Using RavenDB from Serverless applications
I got a great question about using RavenDB from Serverless applications:
DocumentStore should be created as a singleton. For Serverless applications, there are no long-running instances that would be able to satisfy this condition. DocumentStore is listed as being “heavy weight”, which would likely cause issues every time a new insurance is created.
RavenDB’s documentation explicitly calls out that the DocumentStore should be a singleton in your application:
We recommend that your Document Store implement the Singleton Pattern as demonstrated in the example code below. Creating more than one Document Store may be resource intensive, and one instance is sufficient for most use cases.
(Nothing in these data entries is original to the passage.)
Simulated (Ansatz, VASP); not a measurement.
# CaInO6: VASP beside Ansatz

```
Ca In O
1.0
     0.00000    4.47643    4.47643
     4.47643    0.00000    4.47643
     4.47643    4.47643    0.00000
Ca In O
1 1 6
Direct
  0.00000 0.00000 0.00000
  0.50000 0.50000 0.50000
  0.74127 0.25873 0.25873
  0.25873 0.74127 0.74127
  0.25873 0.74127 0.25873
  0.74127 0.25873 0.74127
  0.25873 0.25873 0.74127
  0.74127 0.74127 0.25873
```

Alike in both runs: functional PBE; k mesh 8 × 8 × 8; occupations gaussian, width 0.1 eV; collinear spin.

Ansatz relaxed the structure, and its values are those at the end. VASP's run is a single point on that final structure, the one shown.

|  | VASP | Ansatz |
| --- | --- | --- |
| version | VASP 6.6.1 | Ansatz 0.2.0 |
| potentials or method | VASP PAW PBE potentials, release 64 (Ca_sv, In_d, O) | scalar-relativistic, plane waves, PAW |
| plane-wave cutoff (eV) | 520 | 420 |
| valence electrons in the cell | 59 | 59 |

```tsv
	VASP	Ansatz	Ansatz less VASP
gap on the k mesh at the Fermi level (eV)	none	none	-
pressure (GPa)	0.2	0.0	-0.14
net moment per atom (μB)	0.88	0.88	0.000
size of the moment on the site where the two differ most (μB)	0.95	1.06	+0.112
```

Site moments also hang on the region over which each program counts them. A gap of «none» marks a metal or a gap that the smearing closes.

But the point of Serverless systems is that there is no such thing as a long running instance. As the question points out, that is likely going to cause problems, no? On the one hand we have RavenDB’s DocumentStore, which is optimized for long running processes and on the other hand we have Serverless systems, which focus on minimal invocations. Is this really a problem?
The answer is that there is no real contradiction between those two desires, because while the Serverless model is all about a single function invocation, the actual manner in which it runs means that there exists a backing process that is reused between invocations. Taking AWS Lambda as an example, you can define a function that will be invoked for SQS (Simple Queuing Service), the signature for the function will look something like this:
async Task HandleSQSEvent(SQSEvent sqsEvent, ILambdaContext context);
The Serverless infrastructure will invoke this function for messages arriving on the SQS queue. Depending on its settings, the load and defined policies, the Serverless infrastructure may invoke many parallel instances of this function.
What is important about Serverless infrastructure is that a single function instance will be reused to process multiple events. It is the Serverless infrastructure’s responsibility to decide how many instances it will spawn, but it will usually not spawn a separate instance per message in the queue. It will let an instance handle the messages and spawn more as they are needed to handle the ingest load. I’m using SQS as an example here, but the same applies for handling HTTP requests, S3 events, etc.
Note that this is relevant for AWS Lambda, Azure Functions, GCP Cloud Functions, etc. A single instance is reused across multiple invocations. This ensure far more efficient processing (you avoid startup costs) and can make use of caching patterns and common optimizations.
When it comes to RavenDB usage, the same thing applies. We need to make sure that we won’t be creating a separate DocumentStore for each invocation, but once per instance. Here is a simplified example of how you can do this:
We define the DocumentStore when we initialize the instance, then we reuse the same DocumentStore for each invocation of the lambda (the handler code).
We can now satisfy both RavenDB’s desire to use a singleton DocumentStore for best performance and the Serverless programming model that abstracts how we actually run the code, without really needing to think about it.